In case you missed it
, YouTube recently launched a new user interface designed for the television, called YouTube.com/XL
(for extra large-- just don't wash it on hot or leave in the dryer too long). It is designed to be watched on the big screen and controlled by a remote, versus the web version which is geared towards a PC monitor, keyboard and mouse.
A previous version (YouTube.com/TV) had already been built for some enterprising game consoles like the Wii and Playstation to allow YouTube browsing when connected to the TV, but this version is designed for any TV-connected device.
Still the leader in online video consumption but watching upstarts like Hulu eat their lunch for long-form content, YouTube has been struggling to stay relevant and move beyond their initial "dancing cats" video-snacking charm. They have made a concerted effort to ink long-form content licensing deals and add "high quality" video streams as an option, but have watched as more and more content houses throw their weight behind Hulu's purpose-built site for viewing movies and TV shows (Disney/ABC being the latest
An interesting sub-plot to all of this is the back-room machinations by the content houses to restrict long-form Over the Top (OTT) video content from cannibalizing their lucrative deals with Pay TV operators like cable. A couple of months ago, Hulu bounced Boxee
support after not-so-subtle threats from Hulu's backers who were worried about their OTT video golden goose bleeding into the living room and causing Pay TV cannibalization heart-burn. YouTube is under the same pressure, since you will find all its long-form TV shows stripped from the YouTube.com/XL portal.

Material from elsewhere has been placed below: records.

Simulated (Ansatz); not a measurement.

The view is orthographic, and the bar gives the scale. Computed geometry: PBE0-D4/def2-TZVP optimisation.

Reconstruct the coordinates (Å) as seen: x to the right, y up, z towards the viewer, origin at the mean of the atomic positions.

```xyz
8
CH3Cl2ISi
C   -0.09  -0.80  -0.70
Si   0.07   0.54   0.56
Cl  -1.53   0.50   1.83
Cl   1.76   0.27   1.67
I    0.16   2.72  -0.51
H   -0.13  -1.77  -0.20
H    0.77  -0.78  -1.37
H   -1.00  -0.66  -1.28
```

All of this is a bit like sticking your finger into an elephant-sized hole in the dike. The OTT video threat is coming like a tidal wave, and it will take more than legal wrangling and technical poison pills to keep it from reaching the living room TV. The question is, when will the Pay TV stakeholders devise an adequate strategy to embrace this trend and profit from it? Is there a compelling strategy to allow them to ride the elephant rather than get stomped by it?
While it is still early and “cord cutting” of Pay TV services in favor of free Over the Top video is still less than 1% of consumers, the stakes are high and Pay TV operators are nervous
. Despite their outward claims that the deck chairs are not sliding, the cable companies are not only investing to make their content available online (Comcast’s Fancast is one such example), but also looking for bullet-proof ways to authenticate that only their Pay TV customers can enjoy their own premium OTT content. Time will tell whether their walled gardens can move online without bunnies nibbling, and larger animals stomping, their digital delights.